Up to 10 different soybean fields with center pivot irrigation will be sampled within Delaware. In each field, two locations which receive irrigation and two locations without irrigation will be sampled for both soil nutrient and soybean tissue. This will result in 40 soil and 40 tissue samples for analyses. Fields will include both full season and double crop soybeans.
Soil and tissue samples will be taken at late vegetative/early reproductive stages. Samples will be dried and sent to the University of Delaware for analyses. Soils will be analyzed for the total nutrient suite, as well as pH and organic matter content. Plant tissues will also be analyzed for the full nutrient suite.
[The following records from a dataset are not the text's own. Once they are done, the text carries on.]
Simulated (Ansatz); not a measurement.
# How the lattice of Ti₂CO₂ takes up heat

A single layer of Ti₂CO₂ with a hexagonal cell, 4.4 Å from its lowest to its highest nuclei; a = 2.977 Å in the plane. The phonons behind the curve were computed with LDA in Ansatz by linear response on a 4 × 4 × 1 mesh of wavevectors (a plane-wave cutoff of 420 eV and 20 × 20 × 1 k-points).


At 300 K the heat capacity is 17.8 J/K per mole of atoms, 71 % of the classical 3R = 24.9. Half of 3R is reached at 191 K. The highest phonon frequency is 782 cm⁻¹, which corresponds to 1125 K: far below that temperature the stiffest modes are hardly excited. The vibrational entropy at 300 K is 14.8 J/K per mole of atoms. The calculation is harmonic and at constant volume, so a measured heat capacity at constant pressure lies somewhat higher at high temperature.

Yields, when available, will be correlated to nutrient content of both soils and tissues. Total nutrient uptake of Ca, Mg, and K will be compared among rainfed and irrigated samples to observe differences in soil nutrient vs soil moisture effects on uptake. A final report detailing the results, as well as potential future research projects examining how to
improve nutrient uptake in either rainfed or irrigated fields will be produced.

1) Sample irrigated and rainfed soybean fields, with a focus on dry corners in center pivot fields.
2) Compare Ca, Mg, and K uptake in the tissue vs soil nutrient contents and cation exchange capacity (CEC).
3) Determine the need for future projects to improve uptake of essential nutrients in both rainfed and irrigated fields.

Updated July 30, 2021:
Fields were selected for sampling, but sampling was delayed as we have had a wetter spring and early summer, which reduced stress and the need for center pivot irrigation. Fields sampling is expected to be done the first two weeks of August.

Updated January 1, 2022:
Field sampling was completed for all sites in the late summer by project personnel. Tissue and soil samples were submitted for testing to the University of Delaware Soil Testing lab and should be completed in January.

Updated March 12, 2022:
Final report attached.

View uploaded report

Although Ca, Mg, and K are all exchangeable nutrients that are considered plant available, soil chemistry and plant root interactions result in different uptake and bioavailability. Within the soil, Ca and Mg can move with soil water or by diffusion, while the lower K concentrations do not readily move with soil water. The objectives of this study were to sample center pivots in their dry corners and irrigated regions and compare soil nutrient levels and nutrient uptake in the leaf tissue for potential. To do that, soybean fields 10 center pivots in Delaware were sampled in irrigated and dry corners. Upper leaf tissue and soil samples were obtained at the R2/R3 growth stage and tested for soil characteristics and nutrient contents.

Irrigated soybeans had higher concentrations of N, P, Fe, and Na in the upper leaf tissue, with K and Cu being slightly higher, but not statistically significant. This is not necessarily an issue for yield, as all measured leaf tissue nutrients were within their sufficiency ranges, except Ca which was just below the 0.8% threshold in both rainfed and irrigated soybeans.

Nitrogen also had no significant negative correlations in irrigated fields, with concentrations above threshold values (5.7%), so its possible N was not limited in these scenarios and would not produce negative correlations with other elements. This was not the case in rainfed samples, where N uptake was inversely correlated to Ca, Mg, and Al uptake, potentially due to stress when moisture was limited.

Greater Na concentrations in both irrigated soil and tissue samples was most likely related to salts in irrigation water, with Na having very few relationships to other elements in leaf tissue samples. Iron was also higher in irrigated tissue samples but had more correlations to tissue nutrients in rainfed samples. This may mean that Fe uptake occurred with higher soil moisture but was not related to any other nutrient uptake. Alternatively, Al uptake in rainfed beans may also reflect excess uptake, but under stressed conditions, where it positively correlated with many other tissue nutrients, but had no positive correlations with irrigated soybeans.

All these relationships are based on 2021 rainfall, which was sufficient for most of the early summer in Delaware, and not deficient until late July. It is certainly possible to have different relationships in doughtier years, which includes greater differences (lower N, P, and K in rainfed) between regions or fields with different moisture contents.

Although Ca, Mg, and K are all exchangeable nutrients that are considered plant available, soil chemistry and plant root interactions result in different uptake and bioavailability. In particular K and Mg have antagonistic relationships in both corn and soybeans, with over application of either nutrient suppressing uptake of the other. Within the soil, Ca and Mg can move with soil water or by diffusion, while the lower K concentrations do not readily move with soil water. This results in differences in uptake for soils with adequate moisture versus those under drought stress. Understanding how concentrations of each nutrient, the soil CEC, and soil moisture content interact is important for giving future nutrient
recommendations.